But I said to myself that I had heard that The Rev. Jesse Jackson
was a guest of The Vatican at one time. So just on the strength
of my friend, Jesse Jackson, being accepted, I said I was going
to make a try.
I expressed
a desire. And someone may say, and I can understand it, "Why
would the son of the Hon. Elijah Muhammad, a Muslim, want to go
to overseas to Rome, Italy, The Vatican and be a guest visiting
the Pope of Catholicism, of the Catholic Church or the Catholic
world under the Roman Catholic Church?"
So
I knew it would be looked at as strange and people would wonder
why. But I said to myself, "If the Hon. Elijah Muhammad's son
is accepted in The Vatican to have an audience with the Pope, the
Head of the Catholic Church, that is going to make news everywhere.

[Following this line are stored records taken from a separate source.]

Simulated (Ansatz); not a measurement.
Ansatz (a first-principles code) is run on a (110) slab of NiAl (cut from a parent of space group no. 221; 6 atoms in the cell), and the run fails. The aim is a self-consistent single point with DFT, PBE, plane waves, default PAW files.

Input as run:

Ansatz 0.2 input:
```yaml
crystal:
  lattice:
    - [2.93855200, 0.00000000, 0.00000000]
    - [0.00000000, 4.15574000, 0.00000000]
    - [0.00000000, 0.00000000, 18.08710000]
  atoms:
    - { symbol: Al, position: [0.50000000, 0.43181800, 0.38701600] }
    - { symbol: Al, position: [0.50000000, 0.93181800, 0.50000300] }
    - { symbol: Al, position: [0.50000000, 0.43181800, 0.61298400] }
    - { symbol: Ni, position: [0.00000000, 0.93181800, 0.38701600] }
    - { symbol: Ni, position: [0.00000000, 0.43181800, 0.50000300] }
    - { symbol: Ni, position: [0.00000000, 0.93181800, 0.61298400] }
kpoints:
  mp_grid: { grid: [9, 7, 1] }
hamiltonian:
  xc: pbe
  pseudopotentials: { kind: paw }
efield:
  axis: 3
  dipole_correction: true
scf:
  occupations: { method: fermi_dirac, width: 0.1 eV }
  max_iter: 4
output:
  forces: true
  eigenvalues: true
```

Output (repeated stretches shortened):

That is going to say that he is different. He must
like Christians. He must don't have anything against Christians.
He visited the Pope."
And
it turned out to be much more in it for me than I thought. It became
much more than I expected. But that alone was enough for me. If
it hit the news that I visited the Pope and came there as a Muslim,
but also as a Muslim who came in friendship, to speak with the Pope
and have an audience with the Pope, that would free my community
to move throughout the United States and be more accepted by Christians.
This
is important, because this is a Christian country. It is extremely
important that we go in friendship and move friendly through these
United States with our Christian brothers and sisters.
I
(Imam Shaheed [Abdul Ghani) was blessed to be with you
on the trip when you delivered the message in Rome at The Vatican.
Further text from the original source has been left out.